US deciding how to punish ally Turkey over Russian arms deal

The United States is edging closer to crisis with NATO ally Turkey, now that it has started receiving components of a Russian-made air defense system in defiance of Trump administration warnings

Despite the warnings, the administration was publicly silent on how it would respond to Turkey's announcement Friday that it received the first shipment of the S-400 system. After saying it would hold a news conference Friday morning to discuss the issue, the Pentagon later told reporters that it had been postponed "indefinitely."

The acting secretary of defense, Mark Esper, spoke by phone with his Turkish counterpart for 30 minutes, but the Pentagon declined to discuss the call.

Members of Congress, however, were quick to condemn.

"Turkey and Erdogan must face stiff consequences for this decision," the joint statement by Reps. Eliot L. Engel, a New York Democrat, and Rep. Michael McCaul, a Texas Republican, said, referring to Turkish President Recep Tayyip Erdogan.
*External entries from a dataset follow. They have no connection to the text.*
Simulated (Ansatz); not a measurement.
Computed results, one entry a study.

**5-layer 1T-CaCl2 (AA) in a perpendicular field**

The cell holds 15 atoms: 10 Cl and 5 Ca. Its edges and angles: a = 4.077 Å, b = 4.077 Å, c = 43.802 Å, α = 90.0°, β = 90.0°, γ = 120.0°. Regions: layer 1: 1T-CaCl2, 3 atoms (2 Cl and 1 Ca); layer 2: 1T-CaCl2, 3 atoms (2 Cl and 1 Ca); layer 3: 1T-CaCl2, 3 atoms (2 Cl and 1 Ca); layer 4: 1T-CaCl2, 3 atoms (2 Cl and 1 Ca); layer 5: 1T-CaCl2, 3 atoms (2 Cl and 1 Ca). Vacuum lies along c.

For months, Washington urged Turkey to buy the American-made Patriot air defense system instead and has insisted that buying from Russia would result in economic and military penalties. Turkey has said it was not offered favorable terms on the Patriot.

Among the U.S. penalties would be cutting Turkey out of the multi-national F-35 production program, depriving the Turks of the sophisticated stealth aircraft and the economic benefit of helping to build them.

The U.S. concern is that the S-400 could be used to gather data on the capabilities of the F-35, and that the information could end up in Russian hands. But more than technology is at stake. Turkey has long been a key to the defense of NATO's southeastern flank, and some believe its willingness to buy key weaponry from Russia — long identified as NATO's main adversary — suggests the possibility that its alliance status is in jeopardy.

President Donald Trump recently expressed sympathy toward Turkey's decision to complete the Russia deal, although Erdogan's government has been told that the S-400 is incompatible with NATO air defense systems and is seen by alliance officials as a threat to the F-35.

In the Senate, too, Republicans and Democrats alike expressed dismay at the Turks' move.

"By accepting delivery of the S-400 from Russia, President Erdogan has chosen a perilous partnership with Putin at the expense of Turkey's security, economic prosperity and the integrity of the NATO alliance," the top members of the Senate committees on Foreign Relations and Armed Services said in a joint statement.

Putin has long complained that NATO is designed to target Russia. Some see the Russian sale as an attempt to drive a wedge between NATO allies.

In their joint statement, the Senate committee leaders also called the Turkish action "a troubling signal of strategic alignment with Putin's Russia" and a threat to the F-35 program.

Derek Chollet, a senior defense official in the Obama administration, said Turkey's decision to begin taking delivery of the S-400 was not a surprise.

"It is a major problem for NATO — at best it will limit Turkey's role in the alliance, and at worst things could spin out of control," Chollet said. "Because our shared interests are so compelling I believe Turkey's place in the alliance will endure, but this will do lasting harm — starting with no F-35s, U.S. sanctions, and broader intelligence concerns."

U.S. officials have previously warned that sanctions would be imposed under the Countering America's Adversaries Through Sanctions Act if Turkey went ahead with the S-400 purchase. Sanctions would mark a new low in the already-tense relations between Turkey and the U.S. Last year the United States imposed sanctions on Turkey over its detention of an American pastor, triggering a Turkish currency crisis.

The prospect of a further rupture in Turkey's relations with Washington also raises a delicate issue rarely mentioned in public: the status of American nuclear weapons stored at Turkey's Incirlik air base. Turkey has had a nuclear role in NATO for decades, but this new split is likely to cause some in Washington to question the wisdom of keeping those nuclear bombs at Incirlik. Locations of U.S. nuclear weapons abroad are not publicly acknowledged by the U.S. as a matter of policy.

Turkey has refused to bow to U.S. pressure, insisting that choosing which defense equipment to purchase is a matter of national sovereignty.